Question

How does concentration affect ${{\text{S}}_N}{\text{1}}$ reactions?

Answer 1

Hint : These reactions are a nucleophilic substitution reaction. That is, the functional group already present in the compound is replaced by another functional group which is a nucleophile. Nucleophiles are electron-rich species. And these reactions take place in the presence of a polar solvent.

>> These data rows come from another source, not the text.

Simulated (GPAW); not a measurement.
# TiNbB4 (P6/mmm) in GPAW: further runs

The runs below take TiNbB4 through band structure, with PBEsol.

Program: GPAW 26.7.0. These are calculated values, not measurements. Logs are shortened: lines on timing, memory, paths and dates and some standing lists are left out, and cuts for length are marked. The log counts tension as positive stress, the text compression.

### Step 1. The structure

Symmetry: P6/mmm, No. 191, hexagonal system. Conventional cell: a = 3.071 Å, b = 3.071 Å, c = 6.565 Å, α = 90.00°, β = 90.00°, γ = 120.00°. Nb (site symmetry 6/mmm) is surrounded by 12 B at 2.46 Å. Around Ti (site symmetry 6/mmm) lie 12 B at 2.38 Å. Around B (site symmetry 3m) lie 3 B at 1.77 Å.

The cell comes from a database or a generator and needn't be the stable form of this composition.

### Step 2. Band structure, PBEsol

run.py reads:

Complete Step By Step Answer:
The rate-determining step is the slowest step in a reaction mechanism. The rate-determining step determines the rate law of the overall reaction as it limits the overall rate. Observe that in case of ${{\text{S}}_N}{\text{1}}$ reactions, the bond between the substrate and the leaving group is broken when the leaving group departs with the pair of electrons that previously composed the bond. As a result, the carbon atom in which the previous bond was formed now has a positive charge. The positive charge on a carbon atom is known as a carbocation, which comes from the words carbon and cation, which means positively charged atom. The subsequent step which is the formation of bond between nucleophile and carbocation, occurs rapidly. Since, the slow step of the reaction involves only the substrate, the reaction is unimolecular. And since only the substrate is present in the transition state, the rate of the reaction depends only on its concentration, and not on the concentration of the nucleophile.
Hence, the rate of reaction is unchanged by increasing the concentration of the nucleophile. The rate increases as the substrate concentration grows. However, if we have more than one nucleophile competing to bond to the carbocation, the strengths and concentrations of those nucleophiles affect the distribution of products that you will get. For example, ${\left( {{\text{C}}{{\text{H}}_3}} \right)_3}{\text{CCl}}$ reacting in water and formic acid where the water and formic acid are competing nucleophiles, you will get two different products: ${\left( {{\text{C}}{{\text{H}}_3}} \right)_3}{\text{COH}}$ and ${\left( {{\text{C}}{{\text{H}}_3}} \right)_3}{\text{COCOH}}$ . The relative yields of these products depend on the concentrations and relative reactivities of the nucleophiles.

Note :
Note that ${{\text{S}}_N}2$ reactions are bimolecular and so concentrations of both the reactants determine the rate of the reaction. Other factors affecting the rate of the ${{\text{S}}_N}{\text{1}}$ reactions are the strength of the leaving group and the presence of the polar solvent.